Representatives of the two taxi companies which won the tender to be represented at the airport provided great service at reasonable rates. Their new Mercedes cars were clean and cool with air conditioning. The driver smiled and helped me with luggage.

I was always wondering why people in Crimea never smile.

The initial experience was a huge contrast to previous trips to Crimea, whose notoriously poor service clashes in a strange mismatch with its picturesque cliffs and beaches.

I was always wondering why people in Crimea never smile.

The hotel in downtown Simferopol welcomed me with a lot of smiles and offered a great buffet for breakfast. Had Crimea really changed?

No, unfortunately, I woke up to the same old Crimea.
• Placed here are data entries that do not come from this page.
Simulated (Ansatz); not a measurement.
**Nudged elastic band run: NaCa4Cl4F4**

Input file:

In Crimea, you often have to pre-select your breakfast in advance from three ugly options per day, and this rarely meant you were served faster. It’s a system still in place from Soviet days. If you are staying for a week, you need to guess what you would want on every day. The waiter asks for your room number to match it with your breakfast: A, B or C.

The amazing thing about it all, despite providing such horrible service, such famous Crimean waiters still expect tips!

On this day, he was not happy to see me.

He pretended that he needed to make an urgent phone call. But after a few attempts, he could not get through, as it seemed. I was the only one in the restaurant. I finally got his attention after about 5 minutes.

Did he say hello? Nope!

Did he try to smile – absolutely not!

And the amazing thing about it all, despite providing such horrible service, such famous Crimean waiters still expect tips!

I was always wondering why people in Crimea never smile. My colleagues, who have worked in tourism, said that it is extremely difficult to teach locals in Crimea to smile. It’s as if they lack the muscles to do so.

I remember reading about the deportation of the Tatar people from Crimea, a policy under Soviet leader Stalin who sought to repopulate the peninsula with Russians from the north. People from the north found it very hard to adapt to the local sunny, hot and at times tropical climate. They never learned how to growth indigenous crops that the Tatars had grown on the peninsula for centuries before.

I have noted in Europe people smile more in the south than in the north. It does not work this way for Crimea though.

Whatever the cause of Crimea’s problem with smiling, it remains a mystery for me why so many tourists still go there.

I can’t imagine spending money on my vacation among unfriendly people who never smile. But some people obviously do not seem to mind it. Crimea is crowded and overcrowded as always.